The value of retail sustainable investment holdings in Kenya is projected to climb to Sh2.3 trillion ($19 billion) by 2030. PHOTO | SHUTTERSTOCK


The banking sector in Kenya has been keen to adopt green initiatives that support climate and/or green related projects. Banks are already rolling out initiatives towards more climate-friendly policies and integrating Environmental, Social and Governance (ESG) best practices in their corporate cultures.

While the target of green financing is to enhance the amount of money flowing into sustainable investments through credit facilities, grants and other forms of ventures, the question that begs is, how then can banks and other financial institutions embed green financing practices into their strategies in a manner that will allow them to still realise returns on these investments?

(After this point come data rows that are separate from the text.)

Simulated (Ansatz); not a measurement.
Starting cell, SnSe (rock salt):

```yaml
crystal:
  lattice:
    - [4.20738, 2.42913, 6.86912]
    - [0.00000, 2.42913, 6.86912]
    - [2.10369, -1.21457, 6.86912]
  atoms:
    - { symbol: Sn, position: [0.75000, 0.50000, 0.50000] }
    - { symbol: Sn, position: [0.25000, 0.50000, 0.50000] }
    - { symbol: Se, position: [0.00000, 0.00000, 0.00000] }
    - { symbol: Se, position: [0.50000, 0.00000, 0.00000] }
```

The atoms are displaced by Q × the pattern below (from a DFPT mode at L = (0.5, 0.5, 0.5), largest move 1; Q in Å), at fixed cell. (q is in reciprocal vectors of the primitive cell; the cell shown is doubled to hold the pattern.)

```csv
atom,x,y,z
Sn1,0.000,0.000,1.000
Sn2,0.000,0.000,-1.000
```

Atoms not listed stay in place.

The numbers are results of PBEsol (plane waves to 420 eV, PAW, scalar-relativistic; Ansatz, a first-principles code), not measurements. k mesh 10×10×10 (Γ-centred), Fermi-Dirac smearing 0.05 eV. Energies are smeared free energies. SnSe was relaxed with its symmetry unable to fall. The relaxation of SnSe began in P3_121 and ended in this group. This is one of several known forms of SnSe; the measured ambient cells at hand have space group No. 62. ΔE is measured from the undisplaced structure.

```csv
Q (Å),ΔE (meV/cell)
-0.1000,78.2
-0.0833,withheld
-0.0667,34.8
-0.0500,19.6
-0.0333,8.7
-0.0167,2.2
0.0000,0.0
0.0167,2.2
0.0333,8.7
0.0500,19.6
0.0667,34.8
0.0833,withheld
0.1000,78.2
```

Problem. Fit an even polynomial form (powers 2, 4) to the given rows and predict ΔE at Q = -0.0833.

Already there are key supporting infrastructures and investments put in place by the government to support the adoption and expansions of green financing.

The National Treasury recently unveiled the Kenya Vision 2030 Fourth Medium Term Plan (MTP) 2023 -2027 preparatory process meant to guide the development agenda for the country in promoting social and economic growth, including, laying the necessary infrastructure for the Financial Service Sector (FSS) that could streamline the growth of green financing ecosystem.

Notable progress has been made in the implementation of the three key Financial Service Sector (FSS) plans that have been infused in the Medium-Term Plans for the Vision 2030. These include modernisation and strengthening of the financial sector’s legal and regulatory frameworks and the development of requisite infrastructure to support the sector in its quest for inclusive viable and sustainable investments.

Kenya also launched the Green Bond Programme in 2017 which has seen several key developments in the green financial sector, including the issuance of Kenya's first green bond in 2019. To date, the country has continued to attract tangible international funding for green-related projects and Programmes in various sectors - supported by its broad market infrastructure that includes the Nairobi Securities Exchange.

Despite these significant steps, the green financing ecosystem is yet to seamlessly be designed and aligned to fully explore and expand the available funding windows for green projects that are commercially viable and sustainable to borrowers and lenders.

There are still hurdles for borrowers to flexibly access credits/loans, equities and other funding schemes available for green ventures. For instance, borrowers demonstrating to lenders how their businesses align with the green financing agenda requirements can sometimes imply re-structuring of their production processes in order to be compliant before they can qualify for the green financing.

In many cases, this has an effect on their costs of production and limits their competitive advantage over others. This then makes the funding less attractive to borrowers and in the end, hinders the financial sector’s abilities to spur and facilitate investment in strategic products and innovations that align with green financing policies.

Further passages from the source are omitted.